Several times a week, I pass by the statue of Melville Fuller outside the old Kennebec County Courthouse.  It’s a curious structure — the silver-haired Fuller is robed and seated, and during the winter he often sports a hat. The only monument to Maine’s judicial system, the statue honors the Augusta native for his 21 years as chief justice of the U.S. Supreme Court, from 1888 until his death in 1910.

But should Justice Fuller continue to preside over State Street? As a historian who teaches and writes about the history of race in America, I think the answer clearly is no. Given his record as chief justice, Fuller has not earned the honor.
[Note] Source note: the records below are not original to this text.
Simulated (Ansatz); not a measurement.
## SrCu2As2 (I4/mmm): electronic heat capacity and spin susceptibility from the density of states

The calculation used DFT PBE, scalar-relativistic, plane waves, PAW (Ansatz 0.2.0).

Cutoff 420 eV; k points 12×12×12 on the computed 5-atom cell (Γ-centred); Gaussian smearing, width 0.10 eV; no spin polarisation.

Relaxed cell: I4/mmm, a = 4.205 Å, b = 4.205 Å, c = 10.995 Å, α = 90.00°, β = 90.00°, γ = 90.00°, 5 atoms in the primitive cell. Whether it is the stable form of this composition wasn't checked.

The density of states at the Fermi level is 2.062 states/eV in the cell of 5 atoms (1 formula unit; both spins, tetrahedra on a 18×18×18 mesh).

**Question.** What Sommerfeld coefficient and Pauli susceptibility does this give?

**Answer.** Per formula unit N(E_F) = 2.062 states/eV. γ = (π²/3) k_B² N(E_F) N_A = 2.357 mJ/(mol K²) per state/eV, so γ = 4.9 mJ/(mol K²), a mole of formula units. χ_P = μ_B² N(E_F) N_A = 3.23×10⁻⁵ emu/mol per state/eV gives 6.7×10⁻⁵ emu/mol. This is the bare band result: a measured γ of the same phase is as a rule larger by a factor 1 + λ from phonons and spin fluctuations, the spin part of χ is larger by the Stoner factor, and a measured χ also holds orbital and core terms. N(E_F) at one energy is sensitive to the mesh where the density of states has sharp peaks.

I often caution my students about unfairly applying contemporary standards upon the past. We must deal with the past on its own terms. That doesn’t mean, however, that we should suspend judgment. We can — and we must — examine people such as Fuller in the full context of their time. When we do so, we find that Fuller, and the court that he led, were part of a radically reactionary movement to undo the egalitarian achievements of Reconstruction. Their success in gutting Reconstruction did serious, lasting damage to our country.

Reconstruction was a remarkable, if short-lived, attempt to rebuild the nation in the aftermath of the Civil War. Led by “Radical” Republicans such as Sen. Charles Sumner of Massachusetts (and supported by moderate Maine Republicans such as Sens. Lot Morrill and William Fessenden), Congress enacted a legal revolution in the form of three constitutional amendments. The 13th Amendment officially ended slavery; the 14th Amendment defined national citizenship and enshrined equality before the law as a constitutional principle; and the 15th Amendment protected Black male suffrage.

Emboldened by the Union victory and support from Radical Republicans, formerly enslaved people built schools, churches, and other community institutions. They voted and ran for office — and often won. Black men served in elected office from local school boards on up to the U.S. Senate. During Reconstruction, America enjoyed a brief flowering of interracial democracy.

These biracial state governments were overthrown by homegrown terrorism backed by governmental force. And the Supreme Court provided legal cover for it. Beginning with its decision in the 1883 Civil Rights Cases and accelerating in the 1890s and 1900s, the court systematically reversed Reconstruction-era gains. Under Fuller’s leadership, writes Columbia University’s Eric Foner, the preeminent history of the era, “the Supreme Court’s retreat from Reconstruction reached high tide.”

The Court undermined the 13th Amendment by allowing Southern governments to use prisoners as unpaid labor in a system labeled “slavery by another name.” It distorted the 14th Amendment into a defense of corporate personhood, rather than the rights of minorities. It acquiesced as Southern governments eviscerated the 15th amendment by effectively disenfranchising Black voters. And in Plessy v. Ferguson (1896) it threw its weight behind the White South’s efforts to segregate people by race.

A broad, interracial coalition of Americans fought this effort to re-impose white supremacy across the South. They urged Fuller and the Court to defend equality for all. Fuller chose to ignore those voices. He instead embraced the opposite position that white Southerners should be free to discriminate against and disfranchise Black citizens.

The court’s decisions, Plessy in particular, generated significant protest at the time, and not just from civil rights activists. Justice John Marshall Harlan, a former slaveholder, offered a stinging dissent in Plessy. “Our Constitution is colorblind and neither knows nor tolerates classes among citizens,” Harlan wrote. “In my opinion, the judgment this day rendered will, in time, prove to be quite as pernicious as the decision made by this tribunal in the Dred Scott Case.” Justice Harlan was right. This was a terrible decision, and many people at the time knew it.

White supremacists succeeded in the 1880s and 1890s, and we as a nation have had to live with the consequences of entrenched racial inequality. But we do not have to celebrate their victories, and we should not honor people such as Melville Fuller who aided and abetted them.

Fuller does not reflect our values as a community or our ideals as a nation. His statue should be removed from public grounds. Doing so does not “erase” history. Instead, it shows that we have learned from it.

Chris Myers Asch, of Hallowell, teaches history at Colby College and runs the Capital Area New Mainers Project.